Reviewing corporate documentation, licenses, permits, contracts, or references, including the ATM transaction provider contract.
Reviewing public databases for information on the ATM owners.
Obtaining the addresses of all ATM locations, ascertain the types of businesses in which the ATMs are located, and identify targeted demographics.
Determining expected ATM activity levels, including currency withdrawals.
Ascertaining the sources of currency for the ATMs by reviewing copies of armored car contracts, lending arrangements, or any other documentation, as appropriate.
Obtaining information from the ISO regarding due diligence on its sub-ISO arrangements, such as the number and location of the ATMs, transaction volume, dollar volume, and source of replenishment currency.”


What we do:
As with ALL of our customer base, we monitor (daily) all currency transaction for suspicious activity, unusual increases in cash movement, out of the normal deposits, currency exchanges and withdraws, etc...
At account opening, we do document whether the customer has or will operate a Privately Owned ATM.
We have attempted, to the best of our ability, to identify any current customer who has or plans on operating a Privately Owned ATM.
We do not and will avoid banking ATM ISOs.
We perform all CIP & CDD Risk Assessments on new customers

However, I am attempting to determine whether it is necessary for our bank to create a separate policy and procedure (or add to the current policy) for the sole purpose of monitoring Privately Owned ATM and there relation with ISOs, when in fact we do not have any relationships with ISOs and do not sponsor any networks for ATMs that are not bank owned, which may have a relationship with an ISO.

Our only (current) relationships are with customers who have told us that they have ATM machines within their establishments, but do NOT have any network relationship with our bank. Some do, from time-to-time withdraw cash from their small business accounts to replenish their ATMs. But, as stated above, we monitor large cash transaction ($3,000+) on all of our customers. We simply do not segregate ATM owners from any other “risk” group.

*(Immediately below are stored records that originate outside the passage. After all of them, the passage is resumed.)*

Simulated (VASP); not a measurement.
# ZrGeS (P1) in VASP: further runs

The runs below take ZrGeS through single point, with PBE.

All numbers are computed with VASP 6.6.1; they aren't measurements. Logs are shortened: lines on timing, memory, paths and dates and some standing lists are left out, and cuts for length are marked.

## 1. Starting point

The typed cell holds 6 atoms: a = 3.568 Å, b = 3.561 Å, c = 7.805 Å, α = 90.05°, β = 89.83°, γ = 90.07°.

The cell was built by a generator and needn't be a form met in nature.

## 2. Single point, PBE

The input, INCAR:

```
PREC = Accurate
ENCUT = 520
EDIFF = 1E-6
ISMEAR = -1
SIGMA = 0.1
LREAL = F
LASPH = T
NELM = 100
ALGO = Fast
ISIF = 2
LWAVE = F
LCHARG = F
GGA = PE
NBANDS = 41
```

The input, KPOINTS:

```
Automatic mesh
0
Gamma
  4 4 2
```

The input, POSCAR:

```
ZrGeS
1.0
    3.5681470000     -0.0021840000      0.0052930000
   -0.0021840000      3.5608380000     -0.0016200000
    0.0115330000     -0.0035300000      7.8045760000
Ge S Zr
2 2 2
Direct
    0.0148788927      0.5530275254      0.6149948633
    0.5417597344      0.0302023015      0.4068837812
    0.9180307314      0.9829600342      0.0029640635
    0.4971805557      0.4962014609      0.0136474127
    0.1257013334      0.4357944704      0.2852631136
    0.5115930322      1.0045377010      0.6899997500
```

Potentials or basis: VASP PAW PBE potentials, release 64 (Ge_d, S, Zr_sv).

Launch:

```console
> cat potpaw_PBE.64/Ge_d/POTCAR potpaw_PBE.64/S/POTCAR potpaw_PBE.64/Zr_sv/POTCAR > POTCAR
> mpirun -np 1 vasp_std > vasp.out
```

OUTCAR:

Please help me understand this correctly. What am I missing if my interpretation is off base?
Thank you all kindly.
Posted By: rlcarey

Re: CONFUSED with Privately Owned ATM Guidance - 05/18/12 07:13 PM

I don't really have time to analyze this whole post, but it boils down to this. You have a customer that you have identified as having an ATM. The customer is receiving $1 million a month in credits to the checking account at your bank from the ATM network they have their machine connected too. They never withdraw cash.

Where is the cash to stock the ATM coming from?
Posted By: Polo

Re: CONFUSED with Privately Owned ATM Guidance - 05/18/12 08:50 PM


“Where is the cash to stock the ATM coming from?”

Answering that question should be the “Sponsor” Bank’s responsibility and the ISO.
Regardless of what our customers tell us, we will truly never know the answer to that question.
Not to mention that if they plan on money laundering they certainly aren’t going to tell the truth to begin with.

I’m certainly not trying to be obstinate, but I do not understand exactly what the FFIEC/examiners are wanting banks to do or most importantly WHY.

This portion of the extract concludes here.